Llanymynech Heritage Area is an historic former lime kiln, quarry and industrial site near the village of Llanymynech, Shropshire in the Welsh Marches. The site is adjacent to the A483 road and close to the Montgomery Canal. It is about 6 miles (10 km) south of Oswestry on the English side of the border, and about 9 miles (14 km) north of the Powys town of Welshpool.
This is a nationally significant industrial heritage area, containing one of only three remaining Hoffmann kilns in the country. It provides key insights into industrial archaeology, as it was a major centre of the lime industry until the early 20th century. It is not known when the lime industry started here, but it may date back to medieval times or possibly earlier. The first reference to the site is on a map from 1753. Evidence of early settlement locally includes a prehistoric hill fort on Llanmynech HIll, while Offa's Dyke runs close to the site on the western perimeter. The area also has a long history of industrial activity, including copper and lead mining dating back to at least the Roman period.
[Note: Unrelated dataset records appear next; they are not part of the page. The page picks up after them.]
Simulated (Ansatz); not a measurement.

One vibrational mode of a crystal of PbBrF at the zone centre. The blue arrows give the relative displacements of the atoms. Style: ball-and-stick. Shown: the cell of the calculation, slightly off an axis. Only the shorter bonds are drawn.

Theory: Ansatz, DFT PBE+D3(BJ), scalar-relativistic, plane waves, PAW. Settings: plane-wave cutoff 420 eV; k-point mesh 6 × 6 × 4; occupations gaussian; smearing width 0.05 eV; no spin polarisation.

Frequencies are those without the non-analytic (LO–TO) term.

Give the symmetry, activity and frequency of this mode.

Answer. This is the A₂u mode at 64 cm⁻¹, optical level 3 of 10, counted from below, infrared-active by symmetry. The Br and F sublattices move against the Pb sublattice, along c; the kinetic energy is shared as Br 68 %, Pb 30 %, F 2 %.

Prior to the opening of the Montgomery Canal (then known as the Ellesmere Canal) in 1796, limestone quarrying was undertaken on the site on a relatively small scale, although lime kilns for lime burning appear to have been within the quarry from at least 1753. In 1806 a tramway and incline was constructed to transport limestone from the quarry to a new wharf on the canal. A second tramway was constructed to the east of the site sometime between 1807–1837 and this became the main transport route, remaining in use until the closure of the quarry in 1914.
The 1863 opening of the Llanfyllin branch line, part of Cambrian Railways, had a major impact on the quarry, enabling much faster transportation of limestone and opening up new potential markets. Additional track and sidings were built along with two draw kilns – located to the west of the Hoffman kiln. Designed for continuous operation and built after 1874, these two kilns were abandoned by 1900.
The Hoffman kiln was the last major development on the site and is believed to have been built around 1900, along with additional tramways and rail track. The kiln, which is exceptionally well preserved, measures around 44.8 × 17.5 metres (147 × 57 ft) and has two tunnel vaults entered through 14 round-headed arches. The chimney, a local landmark, stands on a plinth and is around 42.5 metres (139 ft) high.
A restoration project ran from 2006–2009, with funding from both the Heritage Lottery Fund and English Heritage. Additional financial support also came from the Aggregates Levy Sustainability Fund and project partners, with the aim to conserve the site for visitors and educational purposes.
As part of the project, an archaeological investigation was carried out. Its main aim was to gather information about key features of the site – particularly the location of former tramways, ground surfaces and turntable track-beds.
A local community project also received funding from the Heritage Lottery Fund, highlighting the importance of the area through initiatives including:Commissioning a sculpture, information boards, signage and leaflets
Providing picnic benches and seating
Volunteer research visit, wharf clearance, tours and opening of the canalside stable block.
Creating a website and producing a social history archive.
Some artefacts discovered at the site in recent years are on display at Oswestry Town Museum. These range from tools and a quarryman's boot to a tramway sleeper, couplings and a pulley wheel.
This area contains a variety of short or long walks with routes leading passed lime kilns, woodland, canals, old railways, and grazed pastures. Along these routes are various information panels and sculptures to inform you about the area, some of these pathways are rough and so suitable footwear is recommended.